Next he saw Jethro Tull. The opening act was James Taylor’s brother Livingston. The crowd began to boo right away. “It was getting to be a loud roar of hate,” Mike recalled. “By the end of the third song it was the ‘fuck you’ chant. ‘Fuck you! Fuck you!’ The whole Garden’s going ‘Fuck you!’ to one man on an acoustic guitar. That’s pretty impressive. Someone comes out and taps him on the shoulder, like, dude, you gotta go. So he turns around, walks off, and he gets about two-thirds off the stage, so everyone starts applauding. He turns around, comes back out, goes to the mike in says, ‘Oh, so I guess you really want me!’ and just starts playing again. It got violent. There was some hate in the air that night.”
In junior high, they made Mike take some tests and said he’d be a good architect.
He said, “What the fuck is that?” They said, “You build buildings.” He said, “I don’t want to build buildings. I mean, it doesn’t sound like fun.”
In college he took bowling as a class. His grandpa always used to say “learn a trade!” so he majored in communications, deejayed at the radio station and did security at concerts. After Dizzy Gillespie played an afternoon show, Mike volunteered to drive him and the band home. On the way, Mike was told to stop at a bank. The teller wouldn’t cash Dizzy Gillespie’s paycheck without ID, so the great man puffed out his cheeks. She didn’t recognize him. He just happened to have a picture of his large erect penis in action, said “that’s me!” and she screamed. Back in the van, everyone laughed and fired up joints.
Eventually, Mike landed a job at Combat Records, and was soon promoting metal bands like Venom, Slayer, Exodus, and Megadeth. And partying. “I did cocaine in the ’80s once for seven years,” he admitted. “It’s a funny statement, but at some point, yeah, I was on a fucking tear. Yeah! Smoking, drinking, snorting, popping, uhhh running around going nuts.”
So he got it out of his system?
“Yeah! The last time I ever ingested cocaine was February 1987, and it was one of those things where, ‘This is horrible, I feel miserable.’” He started doing it again for a few months and stopped again. He did it one more time and said never again.
Next he went on tour with Megadeth. One of Mike’s jobs was to keep the band from beating the crap out of each other. At the end of a show in Philadelphia, the band’s leader, Dave Mustaine, spat on drummer Gar Samuelson, who returned fire with a drumstick. After Mustaine hurled his guitar into the drum set, everyone went backstage and began screaming. “Come on pussy, what are you gonna do?” Samuelson asked Mustaine, who was waving a broken tequila bottle around, with Mike in between them.
Then they went out and played the encore. “They killed it,” Mike recalled. “The nice thing about this band was they played angry music, so it just added to the intensity of their performance.”

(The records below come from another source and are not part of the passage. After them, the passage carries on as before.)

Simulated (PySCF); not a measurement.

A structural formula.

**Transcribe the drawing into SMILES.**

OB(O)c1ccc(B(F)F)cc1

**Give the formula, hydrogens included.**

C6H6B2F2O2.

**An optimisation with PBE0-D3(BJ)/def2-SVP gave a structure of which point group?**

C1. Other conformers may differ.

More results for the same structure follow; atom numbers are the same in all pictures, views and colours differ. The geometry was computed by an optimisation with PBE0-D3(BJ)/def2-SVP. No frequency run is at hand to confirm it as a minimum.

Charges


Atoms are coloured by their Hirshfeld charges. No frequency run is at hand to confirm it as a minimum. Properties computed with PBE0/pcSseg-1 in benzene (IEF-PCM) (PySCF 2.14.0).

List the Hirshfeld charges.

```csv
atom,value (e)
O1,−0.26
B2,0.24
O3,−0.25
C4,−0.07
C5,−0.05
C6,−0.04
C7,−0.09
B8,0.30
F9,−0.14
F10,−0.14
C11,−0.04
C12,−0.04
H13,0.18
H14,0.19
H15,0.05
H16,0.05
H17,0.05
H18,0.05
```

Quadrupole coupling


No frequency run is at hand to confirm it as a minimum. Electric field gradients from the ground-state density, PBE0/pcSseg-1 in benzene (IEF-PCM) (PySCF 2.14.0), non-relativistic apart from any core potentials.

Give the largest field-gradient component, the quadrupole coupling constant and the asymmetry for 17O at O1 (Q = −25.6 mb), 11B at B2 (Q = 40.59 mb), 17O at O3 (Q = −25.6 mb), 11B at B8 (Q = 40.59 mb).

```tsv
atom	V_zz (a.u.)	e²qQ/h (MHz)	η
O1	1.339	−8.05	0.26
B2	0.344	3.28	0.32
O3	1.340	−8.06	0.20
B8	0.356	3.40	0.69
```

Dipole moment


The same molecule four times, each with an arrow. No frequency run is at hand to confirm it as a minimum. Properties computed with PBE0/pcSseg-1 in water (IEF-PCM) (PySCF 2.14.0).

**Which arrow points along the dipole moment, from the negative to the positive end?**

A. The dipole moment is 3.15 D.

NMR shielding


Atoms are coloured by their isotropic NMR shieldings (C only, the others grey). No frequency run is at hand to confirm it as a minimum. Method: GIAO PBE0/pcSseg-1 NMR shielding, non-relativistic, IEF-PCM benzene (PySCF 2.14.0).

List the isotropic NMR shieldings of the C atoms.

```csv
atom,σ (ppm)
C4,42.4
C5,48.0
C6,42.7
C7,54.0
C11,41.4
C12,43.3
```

Mike had other pleasant memories of the six-week tour: “At some points it was so peaceful and beautiful, seeing rainbows over mountains, and I remember watching Alf a lot. Every Monday I ended up sitting in a hotel room with Dave smoking weed and watching Alf.”
In 1989, Mike went to work for Epic Records. He managed the Cycle Sluts From Hell, sent tapes of brand-new bands like Pearl Jam to influential people, and mentioned the Ozzy tickets he’d scored for them. After an appearance at Tower Records, the Prince of Darkness took a whiz on the manager’s office door while Mike kept a lookout.
In 1994, EMI Records lured Mike away with a ton of money and a fancy title. Right away he didn’t like the vibe (“horrible”), and after the first label meeting, he thought to himself, “What have I gotten myself into? I’m not happy. I fucked up.” One of his big projects was doing A&R for a band he signed, the Fun Lovin’ Criminals. When someone else at the company put a song of theirs on a sampler tape and sent 20,000 copies to record stores, Mike was psyched … until he listened to the cassette. The song didn’t start at the beginning and sounded like shit, so he blew up at the guy: “I said, ‘You wanna know what I think of this tape?’ and I threw it against the wall. I just fucking lost it. I started screaming and yelling ‘You’re a fucking idiot!’”
Although the first Fun Lovin’ Criminals album sold a million copies worldwide, Mike’s two-year contract wasn’t renewed. He fell into a funk, and people stopped returning his calls. “I was bitter and angry and pissed off and not afraid to share it, and it didn’t do me well,” he said.
Mike went from “vice president of rock” to roadie. Former colleagues laughed when they found out he was now driving punk bands to concerts. “People were like, ‘Really, you’re a roadie?’” he recalled. “I go, ‘Yeah, but actually I was happy today.’ I never laughed as much as when I was on the road with the guys in Murphy’s Law.”
Mike took an office job at a music company but got sick of it fast. He preferred deejaying, which he’d been doing part-time, and hanging out at Amy Sacco’s first club, Lot 61. “She was wonderful and always nice, and we stayed friends ever since,” he said.
“It was kismet when we first met,” she emailed. “He is just ALL THAT and more?! I never asked him even one question, he was just ‘Uncle,’ gentle, ethereal, all knowing and a musical magician; with an essence of paco-rabane and an air of mystery …”
Mike became a full-time deejay not long after Ms. Sacco opened up her second club in 2001.
“It was a collision of great people and great circumstances that made for one-of-a-kind nights of fun,” he said of Bungalow 8. “It was a wonderful experience to be able to be there and play music for people and see people be happy.”
The other night at No. 8, a very attractive young stylist approached DJ Uncle Mike. “So what’s your story?” she asked.
He started laughing, and then replied, “Talk to George in about a month. He’ll be able to tell you. It’s a long story, man.”